/s3-to-es

AWS Lambdas to forward ALB/CloudFront/etc logs to Elasticsearch Service

Primary LanguagePython

S3 to ES

Build Status

A Serverless Framework application to help ingest the following S3 logs into Elasticsearch Service:

  • ALB access logs
  • CloudFront access logs
  • CloudTrail logs

It's easy to add other formats as well.

S3 Bucket ---(object creation notifications)---> Lambda ---(HTTPS POST)---> Elasticsearch Service

This repository implements the Lambda functions in the above diagram. You have to supply your own:

  • S3 Buckets
    • S3 event mappings
  • Elasticsearch Service domain
    • (Using a non-AWS ES cluster will work, but you'll have to modify the Lambda's authentication process.)

Usage

  1. Clone this repository
  2. npm install
  3. Create serverless-variables.yml
  4. Deploy the stack: npx serverless deploy --region us-west-2
    1. If you get strange Python dependency errors, run this command from within the Pipenv's virtualenv (eg pipenv shell).
  5. Add event triggers for your S3 buckets to trigger the correct Lambda function. The function ARNs are available in SSM Parameter Store under the /s3-to-es/handlers/ prefix.

Development

General logic is:

  1. Get a line iterator of the source file
  2. Convert every line into an ES document (Python dict) with a source-type-specific transform function
  3. Upload the ES documents in batches to the ES cluster

The lambda handler lives in handler.py and figures out the log type it supports at startup. The transformation function is from alb.py/cloudfront.py/etc, and the heavy lifting is performed by all the code in common.py.

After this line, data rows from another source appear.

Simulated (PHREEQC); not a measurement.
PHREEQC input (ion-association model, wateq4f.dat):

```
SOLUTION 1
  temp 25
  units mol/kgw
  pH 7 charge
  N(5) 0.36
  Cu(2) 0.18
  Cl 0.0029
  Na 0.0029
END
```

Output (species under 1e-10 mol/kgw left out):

Adding support for a new log format

  1. Write two Python functions:
    1. See cloudfront.py for examples.
    2. A function that checks the S3 object name and returns True if if should be processed.
      1. Prevent processing random files, log delivery tests, digests, etc.
    3. A function that transforms the log file into ES documents one line at a time.
      1. Fields _index, _type are required.
      2. Use the Elastic Common Schema to detemine appropriate field names.
    4. Add tests for the above in tests/
  2. Import these functions into handler.py and add a mapping based on LOG_TYPE environment variable.
  3. Add the following to serverless.yml:
    1. New entry under functions
    2. New AWS::Lambda::Permission resource. Use AlbHandlerFunctionPolicy as a template.
    3. New AWS::SSM::Parameter resource. Use AlbHandlerParameter as a template.
  4. Deploy and test your code.